This year I am predicting that she will speak about her son turning 60. She probably won't refer to him by anything as affectionate as his name of course, but by his title, the Prince of Wales. And of course there will be the usual reminder to think about the armed forces – perhaps a mention of William and Harry and their military roles which will then neatly segue into a reminder that family is the most important thing of all.
I visited Poundbury this year, the Prince of Wales's ideal village in Dorset. This is true by the way, not my guess at what the Queen may say, though I am hoping for an element of duplication. My goodness it was awful, thoroughly stripped of personality or quirk. It's designed to have all amenities accessible on foot rather than by car, which is fine until you want to leave, at which point you realise the village itself is only accessible by car. Anyone who was swayed by all the birthday coverage of Charles as a "good egg" with progressive ideas should visit too and be reminded of how reactionary he can be.

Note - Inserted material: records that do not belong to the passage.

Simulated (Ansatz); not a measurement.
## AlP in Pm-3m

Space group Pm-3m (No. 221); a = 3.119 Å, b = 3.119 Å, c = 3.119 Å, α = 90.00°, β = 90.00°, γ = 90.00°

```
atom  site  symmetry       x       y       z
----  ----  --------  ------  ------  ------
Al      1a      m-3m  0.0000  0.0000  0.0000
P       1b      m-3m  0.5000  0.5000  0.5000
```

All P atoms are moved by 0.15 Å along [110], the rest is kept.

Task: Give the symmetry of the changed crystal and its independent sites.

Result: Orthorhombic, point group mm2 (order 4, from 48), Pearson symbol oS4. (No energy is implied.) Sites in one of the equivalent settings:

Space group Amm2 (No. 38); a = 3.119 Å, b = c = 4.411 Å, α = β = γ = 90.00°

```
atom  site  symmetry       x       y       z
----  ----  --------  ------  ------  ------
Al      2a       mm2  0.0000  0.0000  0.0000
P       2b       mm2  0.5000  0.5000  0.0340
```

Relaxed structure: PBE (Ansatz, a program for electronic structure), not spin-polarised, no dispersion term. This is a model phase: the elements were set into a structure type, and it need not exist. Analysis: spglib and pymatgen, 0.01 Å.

I think the Queen knows this and this year I am also looking out for hidden messages to her son – footage of Poundbury to remind her subjects that Charles is not the visionary some people think he is, and perhaps a photo of her mother in the background to remind him of her potential longevity. This may cause a family row at Sandringham, but after the food, the presents and the Queen's Christmas broadcast, surely that is the other essential element of Christmas Day.